On October 21, 2013, AMS filed an order to show cause to be relieved as counsel due to plaintiff’s lack of confidence in their advice. Before the order to show cause was heard, plaintiff voluntarily secured new counsel.”

“Turning first to plaintiff’s legal malpractice cause of action against AMS, she alleges that AMS was negligent in failing to move for attorneys’ fees, resulting in her failure to receive an undetermined award to pay her attorneys. This claim fails because plaintiff’s various successor counsel had ample time and opportunity to make such a motion, and in fact one did (although it was purportedly abandoned) (see Davis v Cohen & Gresser, LLP, 160 AD3d 484, 487 [1st Dept 2018]).

Even assuming AMS was negligent in failing to move for attorneys’ fees, by agreeing as part of the settlement [FN2] to forgo any award of attorneys’ fees except for $20,000, plaintiff cannot show that but for AMS’s negligence she would not have sustained the loss (see generally Tydings v Greenfield, Stein & Senior, LLP, 43 AD3d 680, 682 [1st Dept 2007], affd 11 NY3d 195 [2008] [to establish proximate cause, the plaintiff must demonstrate that “but for” the attorney’s negligence, plaintiff would have prevailed in the matter in question; failure to demonstrate proximate cause mandates the dismissal of a legal malpractice action regardless of whether the attorney was negligent]); 180 Ludlow Dev. LLC v Olshan Frome Wolosky LLP, 165 AD3d 594, 595 [1st Dept 2018] [“While proximate cause is generally a question for the factfinder . . . it can, in appropriate circumstances, be determined as a matter of law”]).

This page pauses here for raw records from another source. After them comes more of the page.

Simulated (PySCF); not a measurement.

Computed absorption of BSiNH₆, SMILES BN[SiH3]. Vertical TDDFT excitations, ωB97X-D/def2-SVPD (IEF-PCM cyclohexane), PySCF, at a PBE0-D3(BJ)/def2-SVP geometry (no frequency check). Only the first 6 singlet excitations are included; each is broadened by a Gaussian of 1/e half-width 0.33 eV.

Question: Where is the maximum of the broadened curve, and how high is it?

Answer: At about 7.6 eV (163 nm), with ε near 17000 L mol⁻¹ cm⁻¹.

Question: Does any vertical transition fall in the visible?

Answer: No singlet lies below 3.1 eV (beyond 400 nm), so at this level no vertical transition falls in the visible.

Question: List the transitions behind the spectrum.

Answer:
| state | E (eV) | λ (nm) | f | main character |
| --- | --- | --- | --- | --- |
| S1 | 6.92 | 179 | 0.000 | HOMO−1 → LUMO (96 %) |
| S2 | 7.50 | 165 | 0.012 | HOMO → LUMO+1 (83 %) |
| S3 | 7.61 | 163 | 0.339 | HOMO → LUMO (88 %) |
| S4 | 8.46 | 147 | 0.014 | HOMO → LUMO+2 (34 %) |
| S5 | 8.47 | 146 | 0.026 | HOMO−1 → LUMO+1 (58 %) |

Next, plaintiff claims that AMS was negligent in allegedly advising her that she was [*3]permitted to move to Connecticut, resulting in the loss of custody of the child. The damages plaintiff seeks are the attorneys’ fees incurred in connection with the husband’s motion to compel her return to New York and future legal fees she will have to expend to recover custody. Again, this claim fails because plaintiff’s alleged damages were not proximately caused by any advice given by AMS, but rather by her own subsequent failure to comply with the terms of the settlement.

Turning to the breach of fiduciary duty claim, plaintiff seeks damages for pain and mental suffering, the $132,000 plaintiff was required to pay the husband for his attorneys’ fees, the attorneys’ fees needed to recover custody of the child, and punitive damages. This claim and ensuing damages sought for the breach are duplicative of the malpractice cause of action (see Alphas v Smith, 147 AD3d 557, 558-559 [1st Dept 2017] [where the court found that the relief sought in the fiduciary duty claim was identical to the legal malpractice claim as it sought similar damages]).”